Trailing underscores for member variables in C++

2019-01-22 01:40发布

I've seen people use a trailing underscore for member variables in classes, for instance in the renowned C++ FAQ Lite.

I think that it's purpose is not to mark variables as members, that's what "m_" is for. It's actual purpose is to make it possible to have an accessor method named like the field, like this:

class Foo {
public:
    bar the_bar() { return the_bar_; }
private:
    bar the_bar_;
}

Having accessors omit the "get_" part is common in the STL and boost, and I'm trying to develop a coding style as close to these as possible, but I can't really see them using the underscore trick. I wasn't able to find an accessor in STL or boost that would just return a private variable.

I have a few questions I'm hoping you will be able to answer:

  1. Where does this convention come from? Smalltalk? Objective-C? Microsoft? I'm wondering.
  2. Would I use the trailing underscore for all private members or just as a workaround in case I want to name a function like a variable?
  3. Can you point me to STL or boost code that demonstrates trailing underscores for member variables?
  4. Does anybody know what Stroustrup's views on the issue are?
  5. Can you point me to further discussion of the issue?

7条回答
我命由我不由天
2楼-- · 2019-01-22 02:19

I'm guessing that utopia would have been to use a leading underscore - this is quite common in Java and C# for members.
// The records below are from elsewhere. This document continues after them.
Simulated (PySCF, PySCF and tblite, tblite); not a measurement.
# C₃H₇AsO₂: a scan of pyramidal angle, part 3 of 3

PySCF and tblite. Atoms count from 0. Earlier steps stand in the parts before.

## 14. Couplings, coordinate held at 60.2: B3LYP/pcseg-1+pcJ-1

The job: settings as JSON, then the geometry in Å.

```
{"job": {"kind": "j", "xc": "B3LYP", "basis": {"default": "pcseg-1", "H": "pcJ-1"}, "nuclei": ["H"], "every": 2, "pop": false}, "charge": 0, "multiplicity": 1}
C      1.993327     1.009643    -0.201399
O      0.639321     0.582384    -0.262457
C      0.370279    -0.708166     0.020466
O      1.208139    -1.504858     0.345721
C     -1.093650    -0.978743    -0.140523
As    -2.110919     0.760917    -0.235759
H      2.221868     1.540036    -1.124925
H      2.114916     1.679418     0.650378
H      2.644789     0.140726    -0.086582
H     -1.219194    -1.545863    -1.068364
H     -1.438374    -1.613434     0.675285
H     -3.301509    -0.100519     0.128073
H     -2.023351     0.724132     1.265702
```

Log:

However, for C, leading underscores aren't a good idea, so hence I guess the recommendation by the C++ FAQ Lite to go trailing underscore:

All identifiers that begin with an underscore and either an uppercase letter or another underscore are always reserved for any use.

All identifiers that begin with an underscore are always reserved for use as identifiers with file scope in both the ordinary and tag name spaces.